Jul 21, 2012

bigger isn't always better

and certainly not for mobile devices. the size of a device determines its mobility: those intended to be mobile, such as laptops and smartphones, should be small, small, small.

laptop manufacturers might consider that some people still use their laptops for things other than movie-watching, and that some people enjoy carrying around a laptop that is fast and fully functional but not the size of a butcher block cutting board. for those who don't watch movies on their laptops, a 16:9 screen proves mildly useful for using the kind of application that has toolbars on the side, but is worse than useless for popular laptop use-cases such as document-reading, code-writing, and scrolling-page navigation. a 4:3, retina-display, 11" macbook air would be a dream with a small footprint. it is all but certain that 2 out of the 3 will be in the next air refresh; will the 4:3 aspect ratio be an option? we, or at least i, can only hope.
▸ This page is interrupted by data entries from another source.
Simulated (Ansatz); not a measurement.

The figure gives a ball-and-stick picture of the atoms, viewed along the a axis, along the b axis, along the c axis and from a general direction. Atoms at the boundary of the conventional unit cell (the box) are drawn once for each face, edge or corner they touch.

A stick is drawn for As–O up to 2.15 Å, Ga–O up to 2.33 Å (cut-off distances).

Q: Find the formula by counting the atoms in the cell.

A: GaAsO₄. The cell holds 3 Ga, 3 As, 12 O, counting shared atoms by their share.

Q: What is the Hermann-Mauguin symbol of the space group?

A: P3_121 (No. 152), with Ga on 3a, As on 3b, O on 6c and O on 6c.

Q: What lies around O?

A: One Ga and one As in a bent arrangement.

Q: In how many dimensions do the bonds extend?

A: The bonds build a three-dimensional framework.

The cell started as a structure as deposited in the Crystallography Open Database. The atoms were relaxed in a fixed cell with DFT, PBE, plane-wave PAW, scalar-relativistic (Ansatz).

smartphones are inherently mobile devices, and the good ones (fast, high-resolution, with good platform compatibility) are now almost all too big. the few small phones these days are mostly underpowered budget models with crummy displays. the iphone is the only exception to this trend: a premium phone with a small footprint. samsung's galaxy line would be more competitive with the iphone if they released a galaxy nexus with a better designed rear camera housing and a smaller footprint than the iphone.

though i am not an apple fanboy, i will say this: apple gets a lot of credit for detail-oriented hardware but they should get more credit for resisting—as few major hardware manufacturers appear to be doing—the urge to differentiate their products by simply making them bigger. that, as kierkegaard says, is the bad infinite.